Terabit DDoS attack era has arrived
A record 1.7 Tbps DDoS attack that ravaged the customer of a US-based service provider is more evidence that the “terabit attack era” has arrived, according to Arbor Networks.
Arbor Networks’ VP of Global Sales Engineering and Operations Carlos Morales said the attack, detected by the Arbor NETSCOUT’s ATLAS global traffic and DDoS threat monitoring system shattered the previous record of 650 Gbps recorded by ATLAS.
In a blog post, Morales revealed that the attack used the same reflection amplification technique as the 1.3 Tbps DDoS attack mounted against Github last week, as confirmed by Akamai.
A reflection amplification attack allows attackers to both magnify the amount of malicious traffic they generate and obfuscate the source of that traffic. It involves turning small requests into larger amplified responses.

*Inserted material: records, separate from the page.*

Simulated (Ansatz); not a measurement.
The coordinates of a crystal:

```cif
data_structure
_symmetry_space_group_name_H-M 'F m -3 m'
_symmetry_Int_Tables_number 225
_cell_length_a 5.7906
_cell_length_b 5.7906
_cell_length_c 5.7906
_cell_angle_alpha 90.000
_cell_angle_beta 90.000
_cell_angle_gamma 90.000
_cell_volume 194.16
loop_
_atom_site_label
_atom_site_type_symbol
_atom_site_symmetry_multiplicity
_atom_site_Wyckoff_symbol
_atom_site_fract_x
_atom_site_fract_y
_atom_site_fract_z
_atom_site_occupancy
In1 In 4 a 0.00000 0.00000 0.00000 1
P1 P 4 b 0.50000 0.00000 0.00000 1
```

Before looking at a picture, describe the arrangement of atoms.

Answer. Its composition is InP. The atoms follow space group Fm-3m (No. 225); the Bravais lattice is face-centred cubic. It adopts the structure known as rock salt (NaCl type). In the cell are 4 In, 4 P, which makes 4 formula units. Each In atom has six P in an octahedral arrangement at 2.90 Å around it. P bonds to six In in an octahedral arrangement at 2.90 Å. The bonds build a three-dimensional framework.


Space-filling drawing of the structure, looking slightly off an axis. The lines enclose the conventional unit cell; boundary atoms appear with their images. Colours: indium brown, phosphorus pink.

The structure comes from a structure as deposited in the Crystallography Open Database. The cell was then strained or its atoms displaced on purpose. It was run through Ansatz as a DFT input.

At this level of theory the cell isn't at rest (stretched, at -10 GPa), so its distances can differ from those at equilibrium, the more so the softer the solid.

The latest trend in such attacks is to use misconfigured memcached servers to launch high-volume User Datagram Protocol (UDP) reflection/amplification attacks.
Despite the massive scale of the attack, the service provider had defence capabilities in place that managed to ensure that no outages were reported, and such attacks are becoming increasingly common.
“While the internet community is coming together to shut down access to the many open mecached servers out there, the sheer number of servers running memcached openly will make this a lasting vulnerability that attackers will exploit,” Morales said.
“It is critically important for companies to take the necessary steps to protect themselves including implementation of best current practices.”